Executives: Erica Mannion – IR Trung Doan – President and CEO Timothy Lin – Interim CFO
Operator: Welcome to the SemiLEDs' Fiscal Fourth Quarter Financial Results Conference Call for the quarter ending August 31, 2013. This call is being webcast live on the Events and Presentations page of the Investors section of SemiLEDs' website at www.semileds.com. This call is a property of SemiLEDs and any recording, reproduction or transmission of this call without the expressed written consent of SemiLEDs is strictly prohibited. As a reminder, today's call is being recorded. You may listen to a webcast replay of this call by going to the Investors section of the SemiLEDs' website, and visiting the Events and Presentations page. I would now like to turn the call over to Erica Mannion of Sapphire Investor Relations, Investor Relations for SemiLEDs.
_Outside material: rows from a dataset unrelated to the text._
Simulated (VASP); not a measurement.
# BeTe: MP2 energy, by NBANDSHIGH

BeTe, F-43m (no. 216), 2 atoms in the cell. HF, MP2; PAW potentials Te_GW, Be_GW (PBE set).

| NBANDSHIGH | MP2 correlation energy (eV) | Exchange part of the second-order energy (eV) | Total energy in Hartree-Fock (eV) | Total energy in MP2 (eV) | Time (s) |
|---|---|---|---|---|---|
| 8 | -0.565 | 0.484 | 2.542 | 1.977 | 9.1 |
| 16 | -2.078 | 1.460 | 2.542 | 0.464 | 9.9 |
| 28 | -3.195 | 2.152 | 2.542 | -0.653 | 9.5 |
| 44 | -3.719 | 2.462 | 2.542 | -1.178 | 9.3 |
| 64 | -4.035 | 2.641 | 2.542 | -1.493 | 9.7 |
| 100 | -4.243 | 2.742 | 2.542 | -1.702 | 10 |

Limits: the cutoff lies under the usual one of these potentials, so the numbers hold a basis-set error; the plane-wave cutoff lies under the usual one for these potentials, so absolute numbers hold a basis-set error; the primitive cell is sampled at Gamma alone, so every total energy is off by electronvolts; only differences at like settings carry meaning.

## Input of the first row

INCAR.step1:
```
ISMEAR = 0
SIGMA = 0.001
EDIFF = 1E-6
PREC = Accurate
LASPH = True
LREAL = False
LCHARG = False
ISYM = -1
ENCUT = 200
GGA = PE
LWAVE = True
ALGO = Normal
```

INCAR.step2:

Erica Mannion: Good morning. Thank you for joining us to discuss SemiLEDs' financial and operating results for the fiscal fourth quarter 2013. With me today are, Trung Doan, Chairman, President and CEO and Tim Lin, Interim Chief Financial Officer. Today, Trung will begin with a brief overview of industry dynamics and details of the fourth quarter and Tim will close the call with a review of the fiscal Q4 financial results. We will not be taking questions in today’s call. On the call today, you may hear forward-looking statements about events and circumstances that have not yet occurred. Actual outcomes and results may differ materially from the expectations contained in these statements due to a number of risks and uncertainties. Please refer to the Company's recent SEC filings at the SEC's website at www.sec.gov for detailed discussions of relevant risks and uncertainties. The Company undertakes no responsibility to update this information in this conference call under any circumstance. The press release distributed today that announced the Company's results is available on the Company's website at www.semileds.com in the Investors section under financial press releases. The current report on Form 8-K furnished with respect to our press release is available on the Company's website in the Investors section under SEC Filings and on the SEC's website. You'll also hear discussions of non-GAAP financial measures. Reconciliation of these non-GAAP measures to the most comparable GAAP financial measures are contained in the press release distributed today, and available on the Company's website. Now, I will turn the call over to Trung Doan, Chairman, President and CEO. Trung, please go ahead.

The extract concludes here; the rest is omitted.